By John McPhaul
The Puerto Rican Independence Party (PIP) leaders in the island Senate and House of Representatives, María de Lourdes Santiago Negrón and Denis Márquez Lebrón, respectively, denounced on Tuesday the alleged hoarding of dozens of properties in the San Juan community of Puerta de Tierra by individuals who are beneficiaries of Laws 20 and 22.
The PIP legislators filed a resolution in both chambers to investigate the effects of displacement in Puerta de Tierra and other communities.
“Given the transformation of the community of Puerta de Tierra, the concern has arisen among the residents of the state-owned buildings that their presence is incompatible with the designs of investors with such high purchasing power and that, therefore, eventually they too are to be displaced,” Santiago Negrón said at a press conference. “There are currently several apartments specially designed for people with mobility problems that have been closed for years. In the case of Parque San Agustín, residents are receiving relocation notices without an absolute guarantee that they will eventually return to what has been their home, in some cases for decades.”
“The entire displacement scheme continues to support the aspiration of certain sectors of a Puerto Rico without Puerto Ricans, and, therefore, the sponsorship by the state of this task concerns us all,” she added.
Márquez Lebrón warned that what “we are experiencing are foreseeable consequences of the privileged treatment of wealthy foreigners in conditions in which there is not even control.”
“The Legislative Assembly has the obligation to do everything in its power to confront these displacement schemes that, as we have witnessed, not only occur in high-cost communities, but also in poor sectors of Puerto Rico where they threaten to continue displacing,” he said.

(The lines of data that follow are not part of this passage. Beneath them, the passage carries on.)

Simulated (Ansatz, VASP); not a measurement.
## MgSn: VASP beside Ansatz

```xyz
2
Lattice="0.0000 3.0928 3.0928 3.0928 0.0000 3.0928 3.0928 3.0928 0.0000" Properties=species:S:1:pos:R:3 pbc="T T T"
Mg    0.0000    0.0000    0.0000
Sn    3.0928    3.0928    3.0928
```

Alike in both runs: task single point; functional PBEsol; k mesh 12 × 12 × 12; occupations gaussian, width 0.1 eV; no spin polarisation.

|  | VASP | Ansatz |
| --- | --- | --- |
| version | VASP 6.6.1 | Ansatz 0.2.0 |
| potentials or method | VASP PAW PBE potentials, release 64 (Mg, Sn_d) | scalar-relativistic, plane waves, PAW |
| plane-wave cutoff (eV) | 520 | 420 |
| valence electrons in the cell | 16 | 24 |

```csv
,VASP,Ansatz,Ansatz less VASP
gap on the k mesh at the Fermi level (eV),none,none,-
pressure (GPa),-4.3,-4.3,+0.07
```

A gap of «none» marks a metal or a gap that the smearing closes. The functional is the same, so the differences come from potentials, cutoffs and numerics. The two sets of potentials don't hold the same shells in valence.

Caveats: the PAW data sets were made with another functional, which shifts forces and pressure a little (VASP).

Joining the PIP lawmakers were Laura Mía González, Jorge Luis González and Ángelo Arroyo, representing the Puerta de Tierra community.
The complaint arises from the concern shown by community residents, who have seen how at a rapid pace investors have been occupying dozens of properties, in some cases entire blocks. The effect has been the displacement of tenants who, given the aggressiveness and suddenness of the displacement, have had to leave that community as it has become impossible for them to find housing there.
According to the preliminary investigation carried out by Adrián González Costa, an adviser to Santiago Negrón, nine beneficiaries of Law 22 have acquired to date 30 buildings in the community, including the old Brumbaugh school and the building that once housed the offices of the newspaper El Vocero. Those transfers of ownership have been altering the identity of the oldest neighborhood on the island, González Costa noted, turning it into the headquarters of numerous units destined for short-term rental.